Driver memory specs inquiry when using Pyspark Script

JaeHwanChoi · October 17, 2023, 7:25am

Hello KNIME Support

I would like to inquire about the specs for Pyspark Script.

Currently, we have a workflow that performs ML analysis through big data. There are 2 Pyspark scripts used for preprocessing and modeling.

I am using it in connection with Livy, but when I put about 3 million data in the simplest model, Random Forest, and run it, the Spark driver uses more than 65GB of memory. (1 executor, 2 cores)

Big data bigger than 3 million cases will require a very large memory, is it normal to use so many resources?

Or is it because the output of big data is not deleted when one Pyspark script is finished, but is stored until the end of the analysis, so the memory is used so much?

Can anyone tell me why the driver is using so much memory, or is there a way to reduce it?

Or is there a reference to the approximate Spark resources used per data?

Any help would be greatly appreciated.

sascha.wolke · October 17, 2023, 5:03pm

Hi @JaeHwanChoi,

Are you using the PySpark API to create the model? You can find the documentation and an example here: Classification and regression - Spark 3.3.0 Documentation

Without using the PySpark API, there is no benefit running your code inside Spark/Livy.

Cheers,
Sascha

JaeHwanChoi · October 18, 2023, 1:17am

Hi. @sascha.wolke

Of course you used the analytics code for Pyspark. The flow is similar to the example above, except that I’m running big data.

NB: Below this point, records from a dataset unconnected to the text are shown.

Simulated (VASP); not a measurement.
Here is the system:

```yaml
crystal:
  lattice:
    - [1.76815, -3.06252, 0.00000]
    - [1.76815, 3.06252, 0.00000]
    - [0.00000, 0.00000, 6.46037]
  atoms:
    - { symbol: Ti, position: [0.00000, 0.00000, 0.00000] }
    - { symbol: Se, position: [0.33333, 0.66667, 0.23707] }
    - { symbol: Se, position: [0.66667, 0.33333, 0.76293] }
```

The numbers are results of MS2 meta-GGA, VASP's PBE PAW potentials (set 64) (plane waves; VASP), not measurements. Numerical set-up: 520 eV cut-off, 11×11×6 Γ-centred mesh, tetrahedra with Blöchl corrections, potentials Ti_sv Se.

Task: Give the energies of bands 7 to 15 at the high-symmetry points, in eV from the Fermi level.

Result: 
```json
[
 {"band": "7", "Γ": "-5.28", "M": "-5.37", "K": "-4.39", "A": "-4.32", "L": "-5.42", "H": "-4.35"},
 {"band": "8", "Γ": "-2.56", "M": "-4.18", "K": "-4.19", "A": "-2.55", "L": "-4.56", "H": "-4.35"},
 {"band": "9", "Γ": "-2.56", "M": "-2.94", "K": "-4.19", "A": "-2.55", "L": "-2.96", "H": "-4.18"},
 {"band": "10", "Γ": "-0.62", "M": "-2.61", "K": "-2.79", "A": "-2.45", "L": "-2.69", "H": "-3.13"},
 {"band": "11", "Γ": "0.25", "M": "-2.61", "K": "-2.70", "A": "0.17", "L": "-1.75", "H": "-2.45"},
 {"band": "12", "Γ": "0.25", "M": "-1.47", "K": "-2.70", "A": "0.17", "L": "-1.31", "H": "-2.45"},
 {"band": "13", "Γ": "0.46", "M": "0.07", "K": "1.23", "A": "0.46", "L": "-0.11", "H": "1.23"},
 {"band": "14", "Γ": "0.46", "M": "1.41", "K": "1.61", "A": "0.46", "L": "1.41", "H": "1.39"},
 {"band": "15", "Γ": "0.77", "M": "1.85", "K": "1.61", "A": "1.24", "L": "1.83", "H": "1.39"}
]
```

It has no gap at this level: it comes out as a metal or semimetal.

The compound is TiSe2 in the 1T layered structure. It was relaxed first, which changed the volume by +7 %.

Do you have any experience running Pyspark scripts based on such big data? Also, I would like to know the memory size of the Driver and Executor used in Spark, is there any reference for this?

I’m asking because it seems to use so much Spark Driver memory (65GB+) to run just 5 million cases that it doesn’t make much sense resource-wise to use Spark nodes.

Thanks

sascha.wolke · October 27, 2023, 3:18pm

Hi @JaeHwanChoi,

Do you have some example code from your PySpark snippet?

This high memory usage in the driver sounds like something goes wrong, the computation and high memory consumption should happen in the executors instead.

What nodes are you using after the PySpark node? Do you export a huge amount of data using the Spark to Table node after your snippet? Maybe double check to write your data using the Spark to Parquet node instead.

Cheers,
Sascha

JaeHwanChoi · October 29, 2023, 5:18am

Thanks for the answer. @sascha.wolke! Unfortunately, I can’t share the code in question as it was developed by a partner, but the algorithms we use are Random Forest and GBM models.

I’m guessing that the high memory usage of the driver is caused by importing and exporting large data. However, the input of Pyspark Script does not use toPandas() and the imported data itself is analyzed in the form of dataframe & rdd.

If so, there is a problem with the output, because when I analyze about 5 million data, the output is 5 million, 3 million, and so on, and I export large data through two ports. At this time, I wrap the data in a spark.dataframe and export it, but I am thinking that the driver usage is overloaded as I go through the process of exporting large data to the output of KNIME’s Pyspark Script only.

Because of this, the derived data already uses a lot of memory for preprocessing and analysis, so Spark to CSV & Spark to Parquet also gives memory errors. Previously, I used Spark to Table, but it also required a lot of memory, so I removed it and changed to Spark to CSV above.

In other words, the question I want to ask is, when analyzing large data with Pyspark Script and exporting large data to the output port, is the driver memory overused by proceeding with spark.dataframe, which is the way KNIME’s Pyspark Script spits out the output, and if so, how can I solve this memory overuse method and spit out large data?

I would be very grateful for a quick response, I’m having major usability issues with too much memory usage.

sascha.wolke · October 30, 2023, 12:56pm

Hi @JaeHwanChoi,

At this time, I wrap the data in a spark.dataframe and export it

This means you create the Random Forest and GBM models using some python framework, and then export it using the Spark API?

I can’t share the code in question as it was developed by a partner

Maybe the partner knows more about the typical Spark memory consumption of his PySpark code.

In other words, the question I want to ask is, when analyzing large data with Pyspark Script and exporting large data to the output port, is the driver memory overused by proceeding with spark.dataframe, which is the way KNIME’s Pyspark Script spits out the output, and if so, how can I solve this memory overuse method and spit out large data?

This is how Apache Spark works, and not related to KNIME. You have to make sure to keep your data in Spark all the time. Otherwise, there is no benefit from using Spark.

There is a Spark Random Forest Learner node in KNIME that does not require any custom PySpark code: Spark Random Forest Learner – KNIME Community Hub

Cheers,
Sascha

system · January 28, 2024, 12:56pm

This topic was automatically closed 90 days after the last reply. New replies are no longer allowed.